Azure / azure-functions-python-worker

Python worker for Azure Functions.
http://aka.ms/azurefunctions
MIT License
331 stars 100 forks source link

[BUG] Very High Memory with Blob Input Binding #1449

Closed ajstewart closed 3 months ago

ajstewart commented 3 months ago

Investigative information

EDIT: See comment after this one but I also observe high memory locally, not just in K8s.

This is a bit of an odd one but I believe something is up with the memory when using the input blob binding and deploying the function to kubernetes.

My scenario is that I was creating quite a basic function that would:

This was:

The function seemed to run ok locally using func tools (Mac M1) but when deployed to K8s either in Minikube or an AKS cluster the memory requirements were very large. In fact the pod memory kept growing and growing until it hit the resource limit and would be restarted (which I had set to 1 Gi). Nothing about the function should require this memory footprint at all.

I have tested in both async and sync function definitions.

I also tested Python 3.10.

After investigating I narrowed it down to the blob input binding. If I turned off the binding and instead used azure-storage-blob sdk to load the image in the function the memory response went back to normal.

I have used the blob input in other functions but this is the first time using K8s.

So I'm not sure if I'm doing something wrong here, but something doesn't seem quite right.

Repro steps

As this is quite a convoluted setup I have written a repo that can reproduce the problem with instructions:

https://github.com/ajstewart/azure-function-input-binding-memory-demo

(Note that while I say on the repo I used 10 messages, below there were 18 messages in the system through various stops and starts when testing)

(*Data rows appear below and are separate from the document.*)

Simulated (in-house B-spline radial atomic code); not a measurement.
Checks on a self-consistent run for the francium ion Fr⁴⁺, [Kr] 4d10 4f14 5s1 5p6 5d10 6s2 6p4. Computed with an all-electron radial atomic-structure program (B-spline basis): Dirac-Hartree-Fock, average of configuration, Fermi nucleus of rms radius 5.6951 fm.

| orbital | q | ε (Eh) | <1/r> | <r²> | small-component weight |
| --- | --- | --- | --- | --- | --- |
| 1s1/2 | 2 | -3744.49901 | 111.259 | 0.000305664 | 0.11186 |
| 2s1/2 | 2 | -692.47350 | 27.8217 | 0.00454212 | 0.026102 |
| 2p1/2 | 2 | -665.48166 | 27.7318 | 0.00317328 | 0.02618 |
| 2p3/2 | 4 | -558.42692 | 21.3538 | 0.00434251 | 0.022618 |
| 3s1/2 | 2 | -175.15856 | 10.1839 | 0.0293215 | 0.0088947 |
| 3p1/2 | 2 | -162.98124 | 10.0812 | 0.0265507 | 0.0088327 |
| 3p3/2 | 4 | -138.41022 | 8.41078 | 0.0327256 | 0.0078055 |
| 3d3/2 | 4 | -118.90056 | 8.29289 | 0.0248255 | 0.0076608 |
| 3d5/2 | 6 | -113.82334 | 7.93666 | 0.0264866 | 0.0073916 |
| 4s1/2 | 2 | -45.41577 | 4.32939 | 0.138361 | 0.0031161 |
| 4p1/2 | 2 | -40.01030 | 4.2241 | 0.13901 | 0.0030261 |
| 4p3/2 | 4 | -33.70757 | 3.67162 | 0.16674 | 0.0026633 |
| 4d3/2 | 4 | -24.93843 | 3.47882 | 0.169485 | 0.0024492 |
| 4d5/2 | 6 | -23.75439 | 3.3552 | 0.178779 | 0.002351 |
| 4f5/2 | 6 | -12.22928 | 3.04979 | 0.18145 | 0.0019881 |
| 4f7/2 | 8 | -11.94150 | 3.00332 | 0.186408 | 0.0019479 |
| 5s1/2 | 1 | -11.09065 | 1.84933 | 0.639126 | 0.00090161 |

Below are the results when using this example function. In my true function where there are other dependencies and a few other steps, the memory increases very rapidly after running.

Using the Input Binding

The Pod memory continues to grow.

image

Sometimes I see it free up a bit but it never gets down to the level of using the SDK below. Usually it ends up reaching a level that forces a pod restart.

High memory on app insights:

image

Using the SDK

The Pod memory hovers around 300MB as you would expect.

Whoops forgot screenshot

Application Insights reports between 500 - 600 MB committed memory, doesn't move much.

image

Expected behavior

I expect to be able to run the azure function using the input binding without excessive memory usage.

Actual behavior

Memory grows and grows using the blob input binding until the pod is restarted.

Known workarounds

Use the SDK instead of the binding.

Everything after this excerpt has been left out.